With The Handmaid's Tale, Minghella is particularly intrigued by the complexity of Elisabeth Moss' portrayal of June this season, in which she's struggling to understand what motherhood means to her now that she's pregnant with Nick's baby, who, by law, is really Commander Waterford and his wife Serena Joy's. He says working opposite Moss is like a master class in acting.

"Whether we’re fighting and screaming at each other or we’re looking at each other silently across a large space, she gives so much to everything," he says, "It makes your life so much easier as an actor because there’s so much truth to play just by looking at somebody’s eye."

George Kraychyk/Hulu

Throughout the series, Nick — the chauffeur for Commander Waterford, an Eye, and June's lover — has been hard to read, and that's the point. "I think it’s a such a fun challenge to play this character that is a spy on a spy on a spy," he says. "[Nick] has to wear a mask to conceal a lot of emotionality."

But Minghella thinks this arranged marriage is cracking Nick's once-steely facade. "I feel strongly that Nick is in no way somebody who endorses this regime," he explains, but adds that this forced union with Eden is "just sort of a sickening onion peel of yet another aspect of how this society functions."

In Season 1, Nick tells June that "there's no point in trying to be tough or brave. Everybody breaks." It seems it might be Nick's time, which doesn't surprise Minghella. "I think he’s heroic in the sense that he ultimately always wants to do the right thing," he says. "I think he has a child to protect and a woman he loves and this is not a world where you want to have emotional investments, so it’s almost to his detriment now that he has something to fight for." But Nick is not like June, "who is in many ways ahead of Nick in terms of integrity and certainly how brave she is."
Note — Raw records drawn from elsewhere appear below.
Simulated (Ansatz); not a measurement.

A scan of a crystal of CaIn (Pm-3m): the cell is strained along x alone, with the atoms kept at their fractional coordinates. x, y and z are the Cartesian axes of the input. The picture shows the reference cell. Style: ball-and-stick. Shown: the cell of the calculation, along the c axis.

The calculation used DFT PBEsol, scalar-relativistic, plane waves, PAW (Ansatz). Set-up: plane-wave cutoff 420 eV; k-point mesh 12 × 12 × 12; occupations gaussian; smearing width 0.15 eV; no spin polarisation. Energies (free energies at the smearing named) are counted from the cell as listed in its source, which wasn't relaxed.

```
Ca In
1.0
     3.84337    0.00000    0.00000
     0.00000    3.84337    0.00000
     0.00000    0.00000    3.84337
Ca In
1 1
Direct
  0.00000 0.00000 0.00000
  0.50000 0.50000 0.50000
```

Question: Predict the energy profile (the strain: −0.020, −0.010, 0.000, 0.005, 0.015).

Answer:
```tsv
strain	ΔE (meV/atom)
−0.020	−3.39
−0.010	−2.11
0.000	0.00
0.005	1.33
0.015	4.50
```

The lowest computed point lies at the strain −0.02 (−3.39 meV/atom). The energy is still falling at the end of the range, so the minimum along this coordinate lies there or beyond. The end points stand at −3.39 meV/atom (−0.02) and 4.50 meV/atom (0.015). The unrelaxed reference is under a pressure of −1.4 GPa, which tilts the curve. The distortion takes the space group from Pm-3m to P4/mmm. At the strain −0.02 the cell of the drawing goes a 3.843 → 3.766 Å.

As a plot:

That's another reason he says men should watch The Handmaid's Tale: To see women who don't need saving, but rather support. It's something that's become even more obvious in the #MeToo era, where women can't be the only ones speaking out about systemic sexism.

"I’m deeply proud to be affiliated with something that I believe is on the right side of this conversation and is pushing this conversation forward," Minghella says. "I believe that film and television has the power to change perception and change people and inspire in this case, a resistance." Now, Minghella's just hoping he can encourage other men to join him.